3 in 4 APAC Banks Believe Fraud Will Increase in 2019, According to FICO Survey

Bank fraud is a global phenomenon. Case in point: almost three in four banks in Asia Pacific anticipate that fraud in their country will increase in 2019, according to a recent poll by FICO.

Of specific concern are transactions completed when neither the card nor the cardholder is physically present (card-not-present or CNP fraud), as well as cards taken out by criminals under false identities (application fraud). These were identified as the two key concerns, as well as the biggest fraud challenges faced by banks in 2019.

“The volume and velocity of transactions is growing in Asia,” said Dan McConaghy, president of FICO in Asia Pacific. “Over 50 percent of global online retail sales in 2018 originated from the region. This growth in ecommerce along with the efforts of banks to digitize more services has seen a change in fraud risk. Dealing with an ocean of transactions means that AI and machine learning are essential when it comes to detecting fraud.”

The survey found that efforts to keep up with changing fraud patterns remain mixed. Most APAC banks surveyed continue to take a precautionary approach to stopping fraud. More than 50 percent of APAC banks continue to simply block cards on the first fraud alert, a rate that remains unchanged from the 2017 survey.

In contrast, 6 percent will keep the card open while trying to confirm fraud with the customer. Positively, this number has doubled since the same question was asked in the previous poll.

“While protection against fraud is important, some banks are still struggling to balance prevention with customer convenience,” said McConaghy. “Smart communications is one tool lenders can use to deliver a frictionless customer experience. Engaging customers with an automated SMS or call to check if a transaction is genuine, while they are still at the register, engages them in the protection of their account and can have a positive influence on their impression of the bank.”  

Interestingly, banks in the region are still measuring their fraud departments on key fraud metrics other than customer satisfaction.

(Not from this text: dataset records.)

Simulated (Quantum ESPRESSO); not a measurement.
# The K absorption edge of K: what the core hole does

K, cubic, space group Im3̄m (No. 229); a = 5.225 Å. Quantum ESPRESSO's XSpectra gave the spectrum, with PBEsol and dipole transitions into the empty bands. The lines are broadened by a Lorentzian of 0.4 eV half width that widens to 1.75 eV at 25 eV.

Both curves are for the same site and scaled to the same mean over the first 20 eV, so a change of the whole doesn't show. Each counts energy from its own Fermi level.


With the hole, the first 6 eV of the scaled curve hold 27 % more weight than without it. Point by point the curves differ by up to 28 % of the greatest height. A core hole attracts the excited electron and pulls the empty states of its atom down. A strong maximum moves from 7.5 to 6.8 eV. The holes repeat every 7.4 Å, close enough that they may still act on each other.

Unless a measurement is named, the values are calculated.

Overall fraud losses remain the leading indicator for 80 percent of APAC banks, followed by revenue at 10 percent. Only six percent of APAC banks ranked customer satisfaction as their number one metric and only four percent said customer attrition was their key measurement.

Of the banks surveyed, 54 percent of respondents said there would be a moderate rise in fraud in 2019 while 20 percent said there would be a significant jump.

Identity theft also remained a key priority for four-in-ten banks. Last year’s survey found that for one in five banks the number of fraudulent applications for credit cards sat between five to 10 percent.

Find out more at www.fico.com.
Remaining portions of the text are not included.